SALEM — The Cub Scouts of Pack 160 may not be experts with a needle and thread, but that didn’t stop them from helping to make dozens of blankets, scarves and hats for victims of Hurricane Sandy.
The Scouts, with help from approximately 100 parents and volunteers, spent two nights at Lancaster School this week made warm weather clothing for some of the thousands of people in New Jersey and New York affected by the storm.
Today, six large bags of the clothing and blankets — all made with donated materials — will be loaded into a tractor-trailer headed for Toms River, N.J. Local stores, including Market Basket, have served as drop-off locations for donations.
The truck, donated by McDevitt Trucks of Manchester, leaves at 5 a.m. tomorrow, according to Neil DeLuca of Derry, an organizer of Operation New Hampshire Cares.
When Pack 160 heard how DeLuca and other New Hampshire residents were teaming up to help storm victims, they leaped at the chance to contribute, den leader Sheri Sharkey said. Her husband, Patrick Sharkey, is the pack master.
The Scouts and volunteers gathered at Lancaster School for several hours to make as many items as they could using fleece and other materials donated by Mill Direct Textiles in Lawrence, Sharkey said.
“A lot of people helped out,” Sharkey said. “That’s what made it work.”
While the adults stitched the clothing, some of the eight Scouts from Sharkey’s Webelos den cut the fabric and created the fringe, along with 15 to 20 Scouts from other groups.
It was valuable learning experience for the Scouts, some of whom didn’t truly understand the impact Sandy had on the thousands of people left without food, water, heat, electricity and even homes, Sharkey said. The storm Oct. 29 also killed 85 people.
“At first, they didn’t really think about it,” she said. “The more you brought it up, the more they thought about it.”

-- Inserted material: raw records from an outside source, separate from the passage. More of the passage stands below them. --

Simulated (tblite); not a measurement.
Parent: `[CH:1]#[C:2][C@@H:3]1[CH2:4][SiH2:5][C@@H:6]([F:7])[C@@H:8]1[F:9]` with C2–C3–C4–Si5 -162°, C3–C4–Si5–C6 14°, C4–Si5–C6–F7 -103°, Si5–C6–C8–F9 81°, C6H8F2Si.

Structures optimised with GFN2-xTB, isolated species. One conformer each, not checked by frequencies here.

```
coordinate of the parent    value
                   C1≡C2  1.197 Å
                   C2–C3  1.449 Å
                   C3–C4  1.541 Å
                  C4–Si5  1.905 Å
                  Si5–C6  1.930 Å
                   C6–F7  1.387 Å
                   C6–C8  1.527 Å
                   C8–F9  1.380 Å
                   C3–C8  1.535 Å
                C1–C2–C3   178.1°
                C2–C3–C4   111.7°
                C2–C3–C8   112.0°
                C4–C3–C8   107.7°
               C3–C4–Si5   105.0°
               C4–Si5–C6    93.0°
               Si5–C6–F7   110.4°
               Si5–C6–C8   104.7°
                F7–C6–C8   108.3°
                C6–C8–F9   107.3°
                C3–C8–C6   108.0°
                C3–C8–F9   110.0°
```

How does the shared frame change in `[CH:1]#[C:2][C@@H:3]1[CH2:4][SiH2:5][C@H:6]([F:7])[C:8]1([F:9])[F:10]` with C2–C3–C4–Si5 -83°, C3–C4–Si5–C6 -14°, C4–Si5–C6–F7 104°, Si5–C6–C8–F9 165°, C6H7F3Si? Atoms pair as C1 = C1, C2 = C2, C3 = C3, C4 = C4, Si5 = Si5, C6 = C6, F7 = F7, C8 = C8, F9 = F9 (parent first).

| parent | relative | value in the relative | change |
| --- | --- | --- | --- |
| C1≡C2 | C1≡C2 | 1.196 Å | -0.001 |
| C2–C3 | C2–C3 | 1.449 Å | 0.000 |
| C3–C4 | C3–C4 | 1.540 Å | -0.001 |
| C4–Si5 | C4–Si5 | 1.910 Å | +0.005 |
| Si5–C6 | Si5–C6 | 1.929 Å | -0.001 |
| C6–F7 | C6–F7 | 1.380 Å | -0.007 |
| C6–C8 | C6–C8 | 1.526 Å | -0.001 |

Sharkey’s 10-year-old son, Jack, asked, “How come they don’t make their own stuff?” she said.
She explained it was because they didn’t have what they needed to help themselves.
As the Scouts wrapped up their project Wednesday night, Jack and fellow Webelo Paul Moreno, 10, explained the importance of assisting the storm victims.
“You are helping people who may not have a house or supplies they need to keep warm,” Paul said.